Bentley Systems has reported US$335.2 million of revenue for the third quarter and $1003.3 million for the nine months to September 30, both up 9.3% on the same time last year.
The New York Stock Exchange-listed software company said subscription revenues were $303.2m for Q3 and $907.8m year-to-date, up 12% and 12.45%, respectively.
Annual recurring revenues reportedly hit $1.27 billion as at September 30 versus $1.12b at the same time in 2023.
“[The] upward inflection in year-over-year ARR growth is directionally consistent with our expectations for this year’s second half, more than compensating for attrition prevailing stubbornly in China,” Bentley CFO Werner Andre said.
“Growth in subscriptions revenues – now 91% of total revenues – remains robust at 12.4% year-to-date in constant currency, although total revenue growth for 2024 is expected at the lower end of our annual outlook range due to continued declines in Cohesive professional services for Maximo.
“Profitability and cash flow in the quarter position us well in relation to our profitability outlook and an increased cash flow outlook for the year.”
Bentley last month entered into a new five-year $1.3 billion bank credit facility with a further $500 million “accordion” feature.
Q3 net income per diluted share was 13c compared with 16c in 2023.
Cash flows from operations in the latest quarter totalled $353.7m compared with $329.6m in the same period last year.
“During my first 100 days as CEO we unveiled ambitious strategic moves that will help propel our future growth,” CEO Nicholas Cumins said.

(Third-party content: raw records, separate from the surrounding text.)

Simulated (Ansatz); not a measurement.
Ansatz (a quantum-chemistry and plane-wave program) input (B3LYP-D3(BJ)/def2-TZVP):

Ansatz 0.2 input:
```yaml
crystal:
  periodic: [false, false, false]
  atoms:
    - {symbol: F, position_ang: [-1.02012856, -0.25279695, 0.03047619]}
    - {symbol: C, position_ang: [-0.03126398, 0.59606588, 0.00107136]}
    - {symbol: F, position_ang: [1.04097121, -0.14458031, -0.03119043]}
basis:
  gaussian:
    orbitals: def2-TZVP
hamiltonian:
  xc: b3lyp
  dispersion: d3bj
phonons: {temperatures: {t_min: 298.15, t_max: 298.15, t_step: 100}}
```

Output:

They included the acquisition of 3D geospatial company Cesium, a strategic partnership with Google to integrate its geospatial content, a new product portfolio for asset analytics and a new generation of engineering applications, both leveraging AI and digital twin technologies.
“Our year-over-year ARR growth on a constant currency basis accelerated to 12% in 24Q3: 12.5% excluding China,” Cumins said.
“Strength was broad based across geographies and sectors as we continued to operate at a high level of performance, with favourable end-market conditions for the foreseeable future.”